Friday, October 5, 2012

Are We Turning Into the Industrial Information Society?



In Frank Webster’s book Theories of The Information Society, he notes that Daniel Bell has famously declared that we have entered The Post-Industrial Society, that we have moved from a production to an information society and the indicator of this change is that we are now a service-based economy.
Bell declares that,
In pre-industrial society life is ‘a game against nature’ where ‘one works with raw muscle power’…in the industrial era where the ‘machine predominates’ in a ‘technical and rationalised’ existence, life ‘is a game against fabricated nature’… in contrast to both, life in a ‘post-industrial society [which] is based on services…is a game between persons’. ‘What counts is not raw muscle power, or energy, but information’ (39).

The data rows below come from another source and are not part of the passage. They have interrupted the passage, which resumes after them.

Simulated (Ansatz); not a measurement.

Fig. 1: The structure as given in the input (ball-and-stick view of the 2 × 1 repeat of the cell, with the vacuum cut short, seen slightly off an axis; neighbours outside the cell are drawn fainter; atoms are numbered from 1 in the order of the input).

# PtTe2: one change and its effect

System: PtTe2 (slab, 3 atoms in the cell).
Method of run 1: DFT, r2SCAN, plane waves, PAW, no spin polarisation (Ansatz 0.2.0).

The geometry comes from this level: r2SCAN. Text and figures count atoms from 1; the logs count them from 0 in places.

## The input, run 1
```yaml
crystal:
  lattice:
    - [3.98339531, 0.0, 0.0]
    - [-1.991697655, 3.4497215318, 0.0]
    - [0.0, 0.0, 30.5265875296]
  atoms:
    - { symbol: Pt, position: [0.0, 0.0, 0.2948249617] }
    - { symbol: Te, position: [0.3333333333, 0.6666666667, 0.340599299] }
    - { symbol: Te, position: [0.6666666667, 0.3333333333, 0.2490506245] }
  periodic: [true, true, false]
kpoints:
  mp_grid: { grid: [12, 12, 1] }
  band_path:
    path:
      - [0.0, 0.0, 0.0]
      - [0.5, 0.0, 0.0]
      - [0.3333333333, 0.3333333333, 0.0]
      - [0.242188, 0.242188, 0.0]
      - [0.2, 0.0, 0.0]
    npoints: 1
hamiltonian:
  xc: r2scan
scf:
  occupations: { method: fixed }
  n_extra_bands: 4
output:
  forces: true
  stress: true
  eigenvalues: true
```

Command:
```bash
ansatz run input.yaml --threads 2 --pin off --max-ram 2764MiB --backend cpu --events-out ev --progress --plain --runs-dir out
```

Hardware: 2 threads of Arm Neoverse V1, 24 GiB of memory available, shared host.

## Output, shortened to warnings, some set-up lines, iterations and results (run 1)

While this statement is mostly true what Bell has not taken into account is the industrial power needed to run the “Information Society.”  Information is a person-to-person transaction, but how does this information travel? It is transmitted over the Internet, by telephone, television, and radio just to name a few. These devices rely on electricity to not only move but also to store the information. The Internet has created a glut of data disguised as information as well as myriad amounts of old information being stored in large data warehouses full of energy burning servers. The result is that information storage is straining the power capabilities, most notably in the United Sates, like never before. According to a nytimes.com article The Cloud Factories Power, Pollution and the Internet by James Glanz,
Worldwide, the digital warehouses use about 30 billion watts of electricity, roughly equivalent to the output of 30 nuclear power plants, according to estimates industry experts compiled for The Times. Data centers in the United States account for one-quarter to one-third of that load, the estimates show…It’s staggering for most people, even people in the industry, to understand the numbers, the sheer size of these systems,” said Peter Gross, who helped design hundreds of data centers. “A single data center can take more power than a medium-size town.
Information is only information if it travels from one person to the next. If the human is taken out of the equation then it ceases to become information and falls to the level of simply being data. Why then do we need to protect insignificant personal data in the same manner as national security secrets? We have effectively become data hoarders by saving old emails, photos and videos with arguably minimal value. It is possible that the amount of energy needed stockpile this data, if left unchecked, could create pollution and industrial waste issues that harken back to the days of the industrial revolution. Perhaps it might be time to amend the age-old maxim that “you can never have enough information” to “how much information do you really need?”
Works Cited:
The Cloud Factories Power, Pollution and the Internet by James Glanz,
Webster, Frank. Theories of the Information Society. New York: Routledge. 2002. Print.